Breaking Bad Store ABQ
Breaking Bad Store ABQ

With our time in Albuquerque coming to a close, we headed out to the highway, making our way to Santa Fe.

When my son had mentioned to his friends that we would be visiting New Mexico, the unanimous suggestion was to visit a place with a very strange name…Meow Wolf.

Meow Wolf, a relatively new experience in Santa Fe (established in 2016) is one of three similar interactive experiences located in the United States. Along with the other two, in Denver and Las Vegas, the explorable art encounter beckons visitors to explore rooms of immersive art. Santa Fe’s version, entitled House of Eternal Return offers 70 rooms which I could only describe as a mix between an art exhibit, escape room, a fun house and a maze.
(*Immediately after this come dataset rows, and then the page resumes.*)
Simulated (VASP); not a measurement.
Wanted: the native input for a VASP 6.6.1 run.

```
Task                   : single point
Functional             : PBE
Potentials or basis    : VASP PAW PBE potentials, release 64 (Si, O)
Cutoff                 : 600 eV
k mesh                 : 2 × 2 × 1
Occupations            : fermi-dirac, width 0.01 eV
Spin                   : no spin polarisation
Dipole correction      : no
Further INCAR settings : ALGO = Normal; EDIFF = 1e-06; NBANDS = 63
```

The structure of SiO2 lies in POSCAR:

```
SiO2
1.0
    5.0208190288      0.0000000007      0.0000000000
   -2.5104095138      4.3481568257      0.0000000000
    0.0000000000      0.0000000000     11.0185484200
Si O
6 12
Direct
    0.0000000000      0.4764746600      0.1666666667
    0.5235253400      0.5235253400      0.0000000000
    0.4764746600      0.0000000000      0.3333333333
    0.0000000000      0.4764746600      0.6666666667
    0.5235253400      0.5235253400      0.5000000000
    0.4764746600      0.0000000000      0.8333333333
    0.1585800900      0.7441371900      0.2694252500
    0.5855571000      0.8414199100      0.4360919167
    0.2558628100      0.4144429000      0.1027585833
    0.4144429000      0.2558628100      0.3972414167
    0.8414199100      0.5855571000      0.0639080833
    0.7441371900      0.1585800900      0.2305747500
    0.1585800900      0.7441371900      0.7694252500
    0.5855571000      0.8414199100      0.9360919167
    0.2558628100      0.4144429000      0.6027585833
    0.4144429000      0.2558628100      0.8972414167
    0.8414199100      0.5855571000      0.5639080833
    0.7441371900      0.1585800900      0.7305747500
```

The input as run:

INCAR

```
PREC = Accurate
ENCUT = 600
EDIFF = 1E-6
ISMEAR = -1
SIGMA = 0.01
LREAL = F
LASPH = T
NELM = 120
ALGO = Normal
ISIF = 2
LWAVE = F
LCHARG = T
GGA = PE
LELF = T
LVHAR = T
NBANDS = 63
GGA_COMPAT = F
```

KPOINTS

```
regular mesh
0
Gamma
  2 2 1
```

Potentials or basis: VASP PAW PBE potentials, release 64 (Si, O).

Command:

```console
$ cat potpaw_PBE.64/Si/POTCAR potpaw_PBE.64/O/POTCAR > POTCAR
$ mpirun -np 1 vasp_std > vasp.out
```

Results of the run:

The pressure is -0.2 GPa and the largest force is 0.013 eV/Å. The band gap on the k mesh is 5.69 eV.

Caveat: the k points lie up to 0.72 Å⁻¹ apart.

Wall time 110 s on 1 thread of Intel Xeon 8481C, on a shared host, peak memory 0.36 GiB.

As we parked, we glimpsed what we thought we might experience with its giant metal spider, robot and of course, wolf, in the parking lot! Although we had not purchased tickets prior to our arrival, we learned that we were lucky since it was a weekday that we were able to gain entry, not usual on busy weekends.

Meow Wolf Santa Fe

We began our explorations in the front part of the House, trying to read every piece of paper and attempting to decipher clues. There was a strangely dressed man standing in the stairway talking about missing children and we deduced that children from the storyline were missing. We also heard other speaking about finding hamsters. We did discover a few hidden in various places, but then we never quite understood what to do with this information.

The House
The House
The House, bathroom
Hidden hamsters

Finally, we just decided to have fun and explore all the nooks and crannies. Once we relaxed about the whole affair, it was a great deal of fun just enjoying the unique and unusual artistry.

It was great fun to discover hidden passageways in refrigerators, fireplaces closets and clothes dryers. After exploring both floors of the house, we discovered in the living room a fish tank on a shelf and then a tunnel through the fireplace which led to a life size fish tank which we could walk through! This led to other parts of the exhibit where we encountered a giant neon dinosaur skeleton whose bones made music when you hit upon them, a forest with giant mushrooms and creatures that appeared to be out of the book Where the Wild Things Are, the crazy clown room decorated with recycled bottle caps, cans, compact discs and clown videos, a Chinatown alleyway and the “black and white room” complete with a monster under the sink! There was abstract art and abstract rooms, interactive games hidden away in dark corners and an EDM music room. There was a band playing in the back and walkways overlooking their stage. Everything was dark and bright at the same time and neon and black lighting was everywhere!

Hidden passage
Giant fish tank
Crazy clown room
Live band, top middle
Black and white room
EDM music room

It is one of the hardest things to explain and one of the most unique places I have ever visited! I will definitely have to visit the ones in Denver and Las Vegas which are differently themed.

We realized that if this was our introduction to Santa Fe, we were in for a treat! Meow Wolf was definitely the Cat’s Meow or maybe you could say, the “Wolf’s Meow”!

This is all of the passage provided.